Who are grant applications for?

Who are grant applications for?
A photo I took at the Peak Conference in St Louis

Applications matter for Equitable Grant Making

When thinking about how to make grants more accessible, the applications is often overlooked. We want to change this at Plinth and we think more foundations should do the same.  

For many small charities and community groups, applying for a grant involves navigating a portal that doesn't work properly on a phone, deciphering jargon-heavy guidance notes, and somehow finding several uninterrupted hours to write considered answers to twelve open-ended questions, usually while running service delivery. They're structural barriers and they don't filter out weak applications. They filter out under-resourced ones.

The National Council of Nonprofits reports that 92% of American nonprofits operate on less than $1 million a year. Yet research from the Urban Institute shows that the largest organisations receive nearly half their revenue from institutional sources, while the smallest get less than a fifth. The organisations doing the most community-level work are consistently the ones least able to navigate the systems designed to fund them.

Therefore the application experience (whether intention or not) becomes a gatekeeping mechanism. 

The hidden assumption in grant portals

Most grant management systems are designed with the funder's workflow in mind. That makes sense the funder is paying for the software.The applicant experience tends to be an afterthought: functional enough to get forms submitted and into the system, rarely designed to make submission easy, let alone monitoring and evaluation. And because the foundation doesn't have to complete the questions, they aren't often incentivised to make the application as short and easy as possible.

The assumption baked into most portals is that the applicant has time, a laptop, and probably a grants writer. In reality, many of the organisations applying are run by volunteers squeezing in admin between shifts, or by small teams wearing too many hats. The average community group doesn't have a dedicated fundraiser. They're doing their best with limited time and limited confidence that the effort will pay off.

We all know the process frustrates applicants but it is also indirectly keeping organisations from applying.

What accessible grant making looks like

At Plinth, we’ve spoken to literally hundreds of grassroots charities (check out free Plinth here)  and designed the applicant experience as carefully as the funder-facing one. Some features were easy, low hanging fruit, to add and some we haven’t seen anyone else attempt.

The Easy Stuff:

We think these features are the bare minimum and we were honestly surprised to learn not even form included:

  • Forms should be clean and navigable, with guidance sitting alongside each question rather than buried in a separate PDF. 
  • Questions should reveal progressively, so applicants aren't confronted with a wall of fields on page one
    • However applicants should be able to see all the questions up front so they divide and conquer across the team
  • People should be able to save their progress and return later, from whatever device they're using.
  • Organisations should be able to invite other members of their team to fill out the application
  • Organisations should be able to see their previous applications with that funder in one place

The AI Stuff:

We’ve taken things a step further and made the application a helpful tool of the applying organisation not a hurdle.

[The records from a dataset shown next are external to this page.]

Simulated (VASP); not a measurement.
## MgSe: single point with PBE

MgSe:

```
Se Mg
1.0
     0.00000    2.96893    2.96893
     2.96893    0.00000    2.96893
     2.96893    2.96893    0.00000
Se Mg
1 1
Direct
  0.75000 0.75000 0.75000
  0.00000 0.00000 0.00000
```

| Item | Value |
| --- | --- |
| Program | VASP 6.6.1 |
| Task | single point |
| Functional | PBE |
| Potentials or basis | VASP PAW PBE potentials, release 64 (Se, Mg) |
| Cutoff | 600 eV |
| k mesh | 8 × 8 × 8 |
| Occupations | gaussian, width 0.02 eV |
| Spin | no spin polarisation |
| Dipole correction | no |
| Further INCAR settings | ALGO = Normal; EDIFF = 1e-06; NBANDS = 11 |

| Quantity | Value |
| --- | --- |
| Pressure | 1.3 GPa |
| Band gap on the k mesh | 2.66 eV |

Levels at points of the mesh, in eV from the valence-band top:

It’s common to see an eligibility quiz before an application but, we found organisations would just answer the questions so they could get to the application form and apply even if they weren’t eligible. To be more upfront, we’ve built a website checker, that gives applicants their likelihood of success, so they know they risk they’re taking if they do apply

It can be turned on any application and made mandatory or just suggested:

You can see how L20 Youth Hub did:

Nice, looks like they should apply!

Another way we've made the application more ethical, that seems to have some uptake in the US. Applicants can upload a previous grant application, and Plinth's AI will use it to intelligently pre-populate a new form, adapting existing answers to suit different questions. We already knew that organisations spent a lot of time reworking pasted answers and we figured we might as well use the work they were already doing to help write the new answers. Plinth doesn’t write applications for organisations, but to help them articulate what they're already doing in a way that does justice to the work.

For organisations applying to multiple funders at once, which most small charities are, this is a significant shift. The administrative burden of running parallel applications is one of the least discussed drains on the sector. Anything that reduces it frees up time for the actual work.

If they don’t have an application to feed into the system, we’ve also made built-in feedback so the organisation can get each question reviewed within the application and make sure they’re putting their best foot forward. Without feeding information about their organisation into a model that may not be protected.

And as a quick win: Plinth supports multilingual applications applicants can apply in their own language, with automatic translation back for funders. This matters particularly for community-facing funds where the people most in need of support are least likely to be writing fluently in formal English.

Of course all of these tools can be turned off by the funder. We used them in our most recent Plinth Foundation round and found it saved us time from questions asked and the quality of applications received improved as well

Better access, better decisions

There's a direct line between applicant accessibility and the quality of funder decision-making. When the process is easier, a wider and more representative range of organisations apply. Funders get a clearer picture of what's actually happening in their communities. Funding reaches the places it was always intended to reach.

The application form is not a neutral administrative step. It's the first thing a potential grantee encounters, and it sends a signal about whether a funder genuinely wants to hear from them.

Getting that experience right is part of what it means to be an equitable grant maker. We built Plinth to help funders do exactly that.